Tuesday, August 31, 2010

A Room with a View out of my television

After reading A Room with a View I watched both the 1985 film and the 2007 tv adaptation. Neither was perfect.

The 2007 version was pretty good right up until the end when you realize that they changed the ending. Not only did they change it, they made it sad. The book was written in 1908, well before World War I, but for some utterly bizarre reason they decided to set the movie in 1912 and then kill off Lucy's husband in the war. The book ends happily! They go back to Italy and are happy! But no, they decided that they were going to let Lucy have a little bit of happiness and then take it away! Can you tell I was horrified? This is the version I saw some of ages ago. I probably absorbed the idea that it ended sadly and that was why I didn't want to read it. Why on earth would they want to ruin a lovely happy ending, and turn people off the book? Apart from that, I thought the casting was very good. I like Elaine Cassidy as Lucy better than I like Helena Bonham Carter.

Mind, I did like Helena Bonham Carter in the 1985 version. I'd never seen her in anything from when she was so young, and she did naiveté well. But she wasn't quite... magical enough, I guess. There was something missing. Maggie Smith as Charlotte Bartlett also didn't quite strike me as right. Maggie Smith doesn't really do fluttery, and I always saw Charlotte as fluttery. Sophie Thompson nailed that as Charlotte in 2007--she played Ms. Bates to Gwyneth Paltrow's Emma, we know she can do fluttery. All the other casting was great, however. I particularly liked Daniel Day Lewis as Cecil Vyse, and a very young Rupert Graves as Freddy Honeychurch.

Both of these were fairly good adaptations (apart from 2007's ridiculousness with the ending), but somehow neither of them fit my image of the book. There's a certain lightness about the book. In my head it was always the very bright sunlight filtered through leaves--very green and cool, but bright. Not a heavy lightness. Both the movies went for heavier, gold tones, which to be honest is probably what Italy in the summer looks like, but which still felt wrong. Visually it might have been logical, but I felt it didn't reflect the tone of the book.

Oh, the perils of film adaptation.

2 comments:

Thomas Hogglestock said...

Oh dear. Time for some friendly, healthy disagreement. Maybe it was seeing the 1985 version on the big screen when it first came out, but I think that that version is perfection. Even if you subtract the bad, made-up ending from the 2007 version, I think the '85 version is much more in tune with the novel. And I think Maggie Smith was so wonderful as Charlotte. In the opening couple of scences from the 2007 version I was thinking "Hmm, this is kind of interesting to see the parts played differently." But as the film wore on I liked it less and less.

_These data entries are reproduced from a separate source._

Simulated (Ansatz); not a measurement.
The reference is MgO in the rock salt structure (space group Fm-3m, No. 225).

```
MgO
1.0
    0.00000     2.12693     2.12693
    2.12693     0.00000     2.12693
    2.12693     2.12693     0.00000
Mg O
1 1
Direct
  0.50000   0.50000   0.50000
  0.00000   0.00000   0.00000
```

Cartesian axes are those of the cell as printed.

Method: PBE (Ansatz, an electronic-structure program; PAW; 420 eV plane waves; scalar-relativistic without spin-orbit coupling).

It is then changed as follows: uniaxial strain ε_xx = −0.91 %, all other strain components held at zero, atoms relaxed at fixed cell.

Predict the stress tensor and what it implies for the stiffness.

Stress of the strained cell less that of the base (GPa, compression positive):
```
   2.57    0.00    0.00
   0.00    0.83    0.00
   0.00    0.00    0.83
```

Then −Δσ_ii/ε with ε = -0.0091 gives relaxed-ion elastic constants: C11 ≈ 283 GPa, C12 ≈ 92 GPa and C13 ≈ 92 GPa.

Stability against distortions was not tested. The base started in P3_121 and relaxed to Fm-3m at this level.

Sigh. I guess different points of view make the world go round.

Anna said...

Oh, I agree the 1985 version is better all around, even with my minor casting quibbles. I had casting quibbles with other characters about the 2007 version, and it was kind of generally lacking in something. But I think this might be one of the few books were I have such a specific vision that I'm never going to be satisfied with a movie.